3. Handling of M0_HA_MSG_EVENT_PROCESS message

Having received M0_HA_MSG_EVENT_PROCESS from Motr, hax updates process status in the Consul KV.

@startuml
participant "m0mkfs/m0d" as Motr
participant Hax
participant "Consul KV" as KV
activate Motr
activate KV

Motr -> Hax: Send M0_HA_MSG_EVENT_PROCESS message
activate Hax
Hax -> Hax: Process asynchronously
activate Hax
loop if ConsulException raises
  Hax -> KV: put new status to 'process/{fid}' key
  KV --> Hax
end
deactivate Hax
@enduml

Notes:

  1. The message is processed asynchronously in hax.
  2. No other asynchronous requests can start processing until the current one gets processed.
    • Corollary: In case of Consul consistency issues, all asynchronous processing will be effectively paused: hax will only be responsive on HTTP requests during that time.

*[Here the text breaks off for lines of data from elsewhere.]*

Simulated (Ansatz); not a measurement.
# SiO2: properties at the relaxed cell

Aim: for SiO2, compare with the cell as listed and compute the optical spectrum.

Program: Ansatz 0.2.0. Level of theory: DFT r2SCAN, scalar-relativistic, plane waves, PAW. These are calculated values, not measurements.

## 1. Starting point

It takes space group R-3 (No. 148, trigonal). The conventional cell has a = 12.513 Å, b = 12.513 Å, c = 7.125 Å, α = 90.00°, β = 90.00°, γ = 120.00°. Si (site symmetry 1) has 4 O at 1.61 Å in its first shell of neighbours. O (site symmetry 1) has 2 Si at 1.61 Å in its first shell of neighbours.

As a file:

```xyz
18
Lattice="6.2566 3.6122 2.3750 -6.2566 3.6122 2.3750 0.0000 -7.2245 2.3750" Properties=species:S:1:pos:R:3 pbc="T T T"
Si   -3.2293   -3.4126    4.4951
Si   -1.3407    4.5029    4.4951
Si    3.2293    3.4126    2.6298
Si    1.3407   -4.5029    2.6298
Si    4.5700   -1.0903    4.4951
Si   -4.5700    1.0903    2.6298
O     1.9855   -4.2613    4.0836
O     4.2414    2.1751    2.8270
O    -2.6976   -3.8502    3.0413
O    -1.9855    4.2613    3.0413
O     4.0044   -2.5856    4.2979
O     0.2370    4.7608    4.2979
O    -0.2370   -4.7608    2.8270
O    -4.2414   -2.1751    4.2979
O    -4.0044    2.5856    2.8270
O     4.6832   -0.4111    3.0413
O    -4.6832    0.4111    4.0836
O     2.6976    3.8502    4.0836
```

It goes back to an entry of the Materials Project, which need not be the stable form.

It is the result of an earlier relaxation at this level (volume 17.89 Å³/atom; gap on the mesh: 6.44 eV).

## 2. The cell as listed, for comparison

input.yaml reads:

4. Handling of NVEC_GET request

@startuml
participant "m0mkfs/m0d" as Motr
participant Hax
participant "Consul KV" as KV
activate Motr
activate KV

Motr -> Hax: Send M0_HA_MSG_NVEC message
activate Hax
Hax -> Hax: Process asynchronously
activate Hax
loop if ConsulException raises
  loop for item in nvec
    Hax -> KV: get subtree of 'm0conf/nodes'
    note right of KV
      This is the way to learn the last known
      status of this particular item (regardless
      where exactly this service or process is located).
    end note
    KV --> Hax
    Hax -> Hax: Build ha_nvec reply
    note right of Hax: Resulting no_state is one of (M0_NC_FAILED, M0_NC_ONLINE).
    Hax -> Motr: Send reply of M0_HA_NVEC_SET type
  end
end
deactivate Hax
@enduml

Notes:

  1. The message is processed asynchronously in hax.
  2. No other asynchronous requests can start processing until the current one gets processed.
    • Corollary: In case of Consul consistency issues, all asynchronous processing will be effectively paused: hax will only be responsive on HTTP requests during that time.

HA Link callbacks support

Hax processes the following callbacks from ha_link (via m0_ha_halon_interface):

  1. Entrypoint requests
  2. Process status change (namely, M0_HA_MSG_EVENT_PROCESS message with event type M0_CONF_HA_PROCESS_STARTED or M0_CONF_HA_PROCESS_STOPPED). Upon these events receival, hax must update the corresponding KV pair.

Notes:

  1. Hax MUST NOT make any assumption whether the service is registered in Consul. Service registering and watching the KV with the service status is out of hax' responsibilty.
  2. In the future we might want to support Motr service update events (namely, M0_HA_MSG_EVENT_SERVICE message with event type M0_CONF_HA_SERVICE_FAILED, M0_CONF_HA_SERVICE_STOPPED or M0_CONF_HA_SERVICE_FAILED - see m0_conf_ha_service_event enum in motr/conf/ha.h). For the current version this functionality more like an overkill.
  3. In the future versions process update events must be forwarded through Consul-based Event Queue.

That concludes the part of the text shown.